7.2 Techniques for Solving Exponential Functions

Hi, this post covers 7.2 Techniques for Solving Exponential Functions.

- Radioactive Decay
In this chapter, we learned how to find the half-life of radioactive substances, which means we know how to find the half-life of pretty much anything that works in a similar fashion. The equation we are given is:

A(t) = A₀(1/2)^t/h

All we have to do now is substitute a corresponding value in each variable.
t = time, h = half-life, A(t) = mass of substance after a period of time, and A_{0 =} mass of substance at 0 time. If you have any 3 of the 4 variables, then it is possible to isolate and solve for the unknown variable. An example is shown on page 370 of our textbooks.

- Powers With Different Bases
For these types of questions, we can either solve by Applying Algebraic Reasoning or Using a Graphing Calculator.

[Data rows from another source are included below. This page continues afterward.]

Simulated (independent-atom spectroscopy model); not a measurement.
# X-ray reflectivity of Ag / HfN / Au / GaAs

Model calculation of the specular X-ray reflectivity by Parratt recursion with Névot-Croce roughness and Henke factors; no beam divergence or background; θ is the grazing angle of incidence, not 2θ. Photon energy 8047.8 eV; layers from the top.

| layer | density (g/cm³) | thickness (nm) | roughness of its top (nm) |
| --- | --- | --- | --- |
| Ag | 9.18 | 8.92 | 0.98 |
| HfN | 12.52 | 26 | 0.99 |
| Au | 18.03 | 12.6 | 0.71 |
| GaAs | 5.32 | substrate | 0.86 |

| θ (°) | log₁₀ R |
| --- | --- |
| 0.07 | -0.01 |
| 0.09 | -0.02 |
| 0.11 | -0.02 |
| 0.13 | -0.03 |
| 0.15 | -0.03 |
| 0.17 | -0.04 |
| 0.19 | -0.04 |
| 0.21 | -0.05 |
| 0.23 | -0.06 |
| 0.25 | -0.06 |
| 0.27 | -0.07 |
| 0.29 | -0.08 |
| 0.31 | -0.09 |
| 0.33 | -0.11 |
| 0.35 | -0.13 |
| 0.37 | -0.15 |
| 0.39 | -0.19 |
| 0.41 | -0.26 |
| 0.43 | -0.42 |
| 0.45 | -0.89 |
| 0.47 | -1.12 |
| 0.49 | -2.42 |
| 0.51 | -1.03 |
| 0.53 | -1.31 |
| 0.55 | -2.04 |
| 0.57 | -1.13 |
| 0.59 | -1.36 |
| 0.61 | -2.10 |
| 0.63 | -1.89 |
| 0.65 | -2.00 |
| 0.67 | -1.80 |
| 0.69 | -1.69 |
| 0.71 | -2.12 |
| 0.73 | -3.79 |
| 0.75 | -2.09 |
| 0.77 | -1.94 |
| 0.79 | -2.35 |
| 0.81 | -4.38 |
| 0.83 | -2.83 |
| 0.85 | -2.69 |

Applying Algebraic Reasoning:
For this method, we take the log of both sides and use the power law of logarithms.

4^2x-1 = 3^x+2

log4^2x-1 = log3^x+2

(2x - 1)log4 = (x + 2)log3

2xlog4 – log4 = xlog3 + 2log3

2xlog4 – xlog3 = 2log3 + log4

x(2log4 – log3) = 2log3 + log4

x = 2log3 + log4 / 2log4 – log3

After that, just use a calculator if you want to determine the approx. value of the expression. In this case, the answer is approximately 2.14.

- Apply the Quadratic Formula
Lastly, we learned how to solve questions like this:

2^x – 2^-x = 4

In order to use the quadratic formula to solve for this type of question, we must multiply both sides by 2^x in order to generate a suitable equation:

2^x(2^x – 2^-x) = 2^x(4)

2^x(2^x) - 2^x(2^-x) = 2^x(4)

2^2x – 2⁰ = 2^x(4)

2^2x – 1 = 2^x(4)

Then use the power of a power law to the term 2^2x:

(2^x)² – 1 = 2^x(4)

And then write in standard form:

(2^x)² – 4(2^x) – 1 = 0

Then you apply the quadratic formula, leaving you with 2 + sqrt(5) and 2 - sqrt(5).

Alternatively, you could have set k = 2^x and then solved for k which would have yielded

2^x = 2 + sqrt(5) and

2^x = 2 - sqrt(5)

Which would appear to have 2 answers but after taking the common logarithm of both sides, applying the power law of logarithms, and dividing both sides by log2, you would be left with an expression that when inputted into the calculator yields approximately 2.08. As for 2^x = 2 - sqrt(5), the answer would be less than 0, which is not possible since powers always have to be a positive number so this answer can be omitted.

That's about it. Thanks for reading.